Question

A toy rocket is launched vertically from ground level (y = 0 m), at time t=0 s. The rocket engine provides constant upward acceleration during the burning phase. At the instant of engine burnout, the rocket has risen to 68 m and acquired a velocity of 30 m/s. The rocket continues to rise in unpowered flight, reaches maximum height, and falls back to the ground.

Answer 1

1.The time interval, during which the rocket engine provides upward acceleration, is closest to
5.0 s
3.0 s
4.0 s
4.5 s
3.5 s
2.The upward acceleration, in m/s2, of the rocket during the burn phase is closest to
6.0
5.8
6.4
6.2
6.6
3.The maximum height, in meters, reached by the rocket is closest to
125
105
115
120
110
4.The time interval, during which the rocket is in unpowered flight, is closest to
7.0 s
7.5 s
8.0 s
6.5 s
6.0 s
5.The speed of the rocket, in m/s, upon impact on the ground is closest to
37
52
47
57
42

Answer 2

So, you have \(y_0\), \(v_0\), \(t_0\), and the \(y\) and \(v\) at which the rocket stops accelerating. Do you have an equation in mind?

Answer 3

wait its not vf^2=vi^2+2(a)(d) is it?

Answer 4

It definitely is!!

Answer 5

Wait, not that one.. There's no time, t!
One sec.

Answer 6

\[x−x_0 =\frac{v_0 +v_2}{ 2}\ t\] from @Festinger

Answer 7

whats x= again?

Answer 8

Make that a \(y\), since we're dealing with the vertical :)

Answer 9

\(y\) is the height at the end of the interval.

Answer 10

so 68-0= (0+30/2)(t)
which ---> 4.53=t

Answer 11

is that right?

Answer 12

ok can you help me with the next part of the question

Answer 13

... and how do i differentiate between m/s and m/s2

Answer 14

That's what I got! So now you have \(\Delta t\), the time elapsed while the rocket was accelerating upwards. There's a handy equation that is pretty much the definition of acceleration put into math. Do you know it?

Answer 15

It was actually equation (2) from Festinger.
\[a=\frac{\Delta v}{\Delta t}\]

Answer 16

haha i actually knew that one!

Answer 17

so 30-0/4.5-0
which ---> a=6.6
is that right?

Answer 18

ok next part

Answer 19

Again, got the same thing! Sorry, I'm multitasking.
For this one did you have an equation in mind?

Answer 20

x=x0+v0t+1/2at^2

x−x0=v0+v2t

Answer 21

one of those right?

Answer 22

And m/s is velocity, while \(m/s^2\) is acceleration.

You have to make sure you're thinking of the right variables for this new interval, which is after the rocket boosted up. Now you don't necessarily know the time interval until it reaches the top. But you do know it stops at the top before heading down, so the final velocity is 0.

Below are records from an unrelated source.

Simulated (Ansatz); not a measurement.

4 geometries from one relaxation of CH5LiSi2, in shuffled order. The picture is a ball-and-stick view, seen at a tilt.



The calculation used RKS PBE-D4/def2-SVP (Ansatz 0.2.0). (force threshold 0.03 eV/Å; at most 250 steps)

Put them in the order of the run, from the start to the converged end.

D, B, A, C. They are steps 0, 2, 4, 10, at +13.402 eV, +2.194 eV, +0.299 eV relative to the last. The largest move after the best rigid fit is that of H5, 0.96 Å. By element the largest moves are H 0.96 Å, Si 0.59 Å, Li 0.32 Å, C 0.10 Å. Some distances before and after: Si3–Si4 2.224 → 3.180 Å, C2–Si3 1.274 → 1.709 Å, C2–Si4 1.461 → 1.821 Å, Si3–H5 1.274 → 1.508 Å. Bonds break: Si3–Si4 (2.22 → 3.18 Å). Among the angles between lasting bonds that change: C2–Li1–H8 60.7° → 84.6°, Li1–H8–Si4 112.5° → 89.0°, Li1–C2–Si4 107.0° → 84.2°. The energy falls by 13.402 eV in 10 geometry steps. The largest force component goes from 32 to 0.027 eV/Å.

To start, you know you're up 68m, and you have a velocity of \(30\ m/s\) to start with and \(0\ m/s\) at the end. You use \(-9.8\ m/s^2\) for gravitational acceleration, right?

Answer 23

Or \(-10\ m/s^2\)?

Answer 24

right

Answer 25

For this second interval, you can use \(v^2 = v_0^2+2ad\) to find the distance while the rocket was not boosting. Then you can add it to the 68m you were up already.

Answer 26

i got 45.91+68 to get 114
so about 115 correct?

Answer 27

Yeah! I got 45 when using \(10\ m/s^2\), and same as you with \(9.8\ m/s^2\), so yeah!

Answer 28

perfect! how bout the next question

Answer 29

Well, the first part of unpowered flight is what we just worked with. The initial \(v\) was \(30\ m/s\), the final \(v\) was \(0\). The acceleration was \(-10\ m/s\), so you can use the definition of acceleration again!

Answer 30

but that didnt work... i got 3, wouldnt i need at east one time (initial or final)

Answer 31

what did you get?

Answer 32

Yeah, that interval is about 3s. But then there's the entire fall to go yet! You know how high you are (\(d\)), and the acceleration from gravity (\(-10\ m/s^2\)), and the velocity you start with at the top. You need the time!

Answer 33

I sort of want to find #5 first... To get the final velocity. But there's probably an equation to go on with #4!

Answer 34

lets do number 5 first then

Answer 35

I agree.

Answer 36

i honestly have no clue how you do number 4 or 5

Answer 37

Haha, #5, then.

Answer 38

So, let me draw a picture. They usually help. It'll be sloppy, but quick. I'll draw only the fall.

Answer 39

\[v^2 = v_0^2+2ad\]

Answer 40

whats d=

Answer 41

115 or 68?

Answer 42

115 right?

Answer 43

115, yeah!

Answer 44

That was our max height...

Answer 45

would we want to use 9.8 sense it is asking in m/s

Answer 46

\[v = \sqrt{v_0^2+2ad}\]

Answer 47

\(a\) is about \(-10\ m/s^2\), and \(v\) will come out to be in \(m/s\).

Answer 48

ok

Answer 49

i got 47.95 so about 47 right?

Answer 50

I got the same! Back to #4!

Answer 51

We found the freefall going up to be 3s.
Now we have...And the handy definition of acceleration says that the time for the descent is...

Answer 52

\[a=\frac {v-v_0}{\Delta t}\]

Answer 53

i got 4.7 thats not rght

Answer 54

But that was only the freefall descent. There was also the freefall ascent. You see where I'm going?

Answer 55

you add them? idk

Answer 56

Take a guess.

Answer 57

is it 7.5?

Answer 58

That's what I got at first, but it was sort of between answers. So I used the real values. The time up was 30/9.8 and the time down was about 48/9.8, and I added them to get about 8s.

Answer 59

So, I think that's the answer it should want...

Answer 60

yea great thank you so much! i really appreciate it, and im glad you actually taught me how to do it instead of just giving me the answers... haave a good night and maybe you can help me again in the future. Thanks!

Answer 61

It's about 7.75 with \(a=10\ m/s^2\) though....

Answer 62

8 worked perfectly

Answer 63

I'd like to help if possible! And I wish those answers weren't so close together! Did you get them all right?

Answer 64

yup! 100% (it looks like there werent any point deductions for late answers either :) )

Answer 65

im going now but thank you again!

Answer 66

You're very welcome! And you did well! :)

Answer 67

Glad it all worked out.